Book Review: "Six Stories" by Stefan Zweig
5/5 - Stefan Zweig's short works contain meticulously written extended metaphors about the wars and their horrors...

Stefan Zweig is probably one of my favourite writers of all time. His language is often terrifyingly emotional and tear-inducing. I purposefully left Six Stories for a while because of the emotions it may bring up that I really wasn't quite ready for until now. 6 years' ago, I said this about Journey into the Past if you would like to read it:
Stefan Zweig's books always attract me. I try to stay away from them because "The Impatience of the Heart" emotionally damaged me. This one is about a man called Ludwig who has his world turned upside down after he returns from the first world war to be with the woman he loves. It's a horrid love affair and a descent into unbridled madness. It's a passionate and violent love story waiting to implode and it's a memory of a long lost lifestyle that has no place in the new world. I cried.
So, let's take a look at the Six Stories and whether they reflect the same feelings, atmosphere and whether it contains the same language/style.
The first story is called The Invisible Collection and is about an art dealer who visits a blind collector believing his treasures intact and still there during the German inflation period. Believing that the blind collector's truths about them never being sold at first, the art dealer soon realise that they were sold long ago. They were since replaced with cheap copies. He then realises that if the blind collector knew this, it would completely shatter his world, making him think he was not in fact, that good at his job. The art dealer therefore withholds the information he has learnt. He comes back to admire paintings that no longer exist in order to maintain this illusion out of compassion for the collector. This is one thing Stefan Zweig does really well, he presents us with extended metaphors. This extended metaphor concerns what happens when people maintain illusions out of compassion, especially when reality is something much worse.

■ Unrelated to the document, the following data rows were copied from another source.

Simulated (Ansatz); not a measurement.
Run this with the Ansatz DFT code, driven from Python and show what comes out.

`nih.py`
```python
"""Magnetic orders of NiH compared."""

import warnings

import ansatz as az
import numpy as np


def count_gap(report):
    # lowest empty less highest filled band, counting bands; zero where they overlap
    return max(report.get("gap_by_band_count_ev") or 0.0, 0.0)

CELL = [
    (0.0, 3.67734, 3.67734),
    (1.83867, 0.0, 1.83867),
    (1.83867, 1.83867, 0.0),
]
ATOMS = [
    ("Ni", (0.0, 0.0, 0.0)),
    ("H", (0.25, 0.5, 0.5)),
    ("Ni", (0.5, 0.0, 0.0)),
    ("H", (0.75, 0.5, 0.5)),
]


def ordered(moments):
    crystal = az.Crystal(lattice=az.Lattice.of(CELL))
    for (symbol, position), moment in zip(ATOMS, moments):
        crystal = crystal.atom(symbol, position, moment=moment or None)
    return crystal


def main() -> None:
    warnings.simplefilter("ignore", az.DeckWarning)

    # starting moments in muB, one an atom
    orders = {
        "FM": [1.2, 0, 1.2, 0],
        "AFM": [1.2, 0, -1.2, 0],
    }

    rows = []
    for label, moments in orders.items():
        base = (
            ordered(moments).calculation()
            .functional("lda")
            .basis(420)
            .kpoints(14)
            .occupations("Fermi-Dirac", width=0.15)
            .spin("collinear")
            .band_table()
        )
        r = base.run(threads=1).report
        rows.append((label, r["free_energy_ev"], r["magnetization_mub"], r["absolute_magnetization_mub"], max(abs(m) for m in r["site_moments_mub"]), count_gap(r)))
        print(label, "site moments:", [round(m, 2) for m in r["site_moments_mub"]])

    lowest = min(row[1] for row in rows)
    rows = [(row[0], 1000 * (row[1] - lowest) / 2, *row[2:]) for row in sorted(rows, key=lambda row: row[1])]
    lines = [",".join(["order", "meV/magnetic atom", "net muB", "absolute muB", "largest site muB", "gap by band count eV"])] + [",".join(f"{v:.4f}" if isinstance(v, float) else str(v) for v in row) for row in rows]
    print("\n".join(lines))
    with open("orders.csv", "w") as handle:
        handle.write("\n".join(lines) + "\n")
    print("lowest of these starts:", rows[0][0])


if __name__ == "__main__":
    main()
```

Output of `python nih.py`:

The next story is called Episode on Lake Geneva and is about a soldier who becomes obsessed with architecture after encountering a lakeside retreat in which there is decay. The PTSD of war he experiences is littered with the knowledge that things that previously existed are now dying, the lakeside retreat being a physical manifestation of that. He then begins to have these intense mental breakdowns. His memory haunts him horribly and he ultimately becomes hyper-aware of the situation he finds himself in. His history as a soldier has been a catastrophe for the real world, even if it was a job for him. Stefan Zweig definitely presents us with his common obsessive and terrified characters, underscored by their own sense of depression whilst being hyper-aware of their own existence. It's the opposite of "ignorance is bliss".
Another story is called Leporella. It is about a servant of the same name who, in Vienna, devotes herself to a baron with a broken marriage. Her devotion becomes the subject of rumour, some stating that she may have organised the death of the wife in order to solidify her space in the baron's life. But ultimately, after much chasing and chasing, the baron realises she is in fact, quite high maintainence in terms of her emotions. He rejects her and her obsession leads to her emotional downfall. This is Stefan Zweig doing what he does in Beware of Pity but in a slightly different way. He tells us the story of what happens when we do not create boundaries, especially where heightened emotions are concerned.

The next story, entitled Buchmendel, is about Jakob Mendel who is a book-dealer. He's famous in Vienna's reading circles for how smart he is. But, he is accused of befriending the enemy during the war and is therefore interned. When he is released, he returns to find his entire old world has changed. The cafe he once loved is gone and his mind is not the way it used to be. Things have changed and not for the better. His clients are no longer around and he can no longer recall texts like he should be able to. His identity becomes unstable. Stefan Zweig definitely believed that these wars were going to destroy the souls of the individuals who have to endure it - I mean he didn't exactly have high hopes for Europe as we understand. We cannot say that he didn't warn us.
The Buried Candelabrum is the next story and looks at the way our own histories can make us long for things. A rabbi is set to inherit an artefact which is the buried candelabrum of ancient ritual. Through this, we come to understand how he yearns for his homeland, how he aches for his spiritual and physical home. The dislocation he feels in himself is ultimately one of the saddest things about the whole anthology. His whole character is haunted by the threat of uncertainty and obviously, when we as readers look at the history of the Jewish people of the 20th century, we cannot say that things got better for him. This had such an emotional atmosphere. If you love Stefan Zweig's stories of spiritual breakage then you will adore this story.
The final story is called Burning Secret and is about a baron who captivates the son of a woman who is a grieving widow. The son idolises the rich man, and thus he can set about manipulating the mother but something goes horrible wrong before he can go about it. There's a rebellion that I don't want to say too much about because to be honest, it is definitely a spoiler. If there is another thing that Stefan Zweig is brilliant at, it is showing us the way in which the rich can manipulate others to their own will, even if they are threatened with being uncovered. Perhaps it is only fierce rebellion that will stop them. Again, it is an extended metaphor and it is brilliantly woven into the text.
I hope you enjoyed reading this fairly long review. I could not exactly choose which stories to cover and so I simply covered all of them, there are only six at the end of the day. Again, if you haven't yet read Stefan Zweig's works then I suggest you start with Beware of Pity and work you way around from there. They are all brilliant.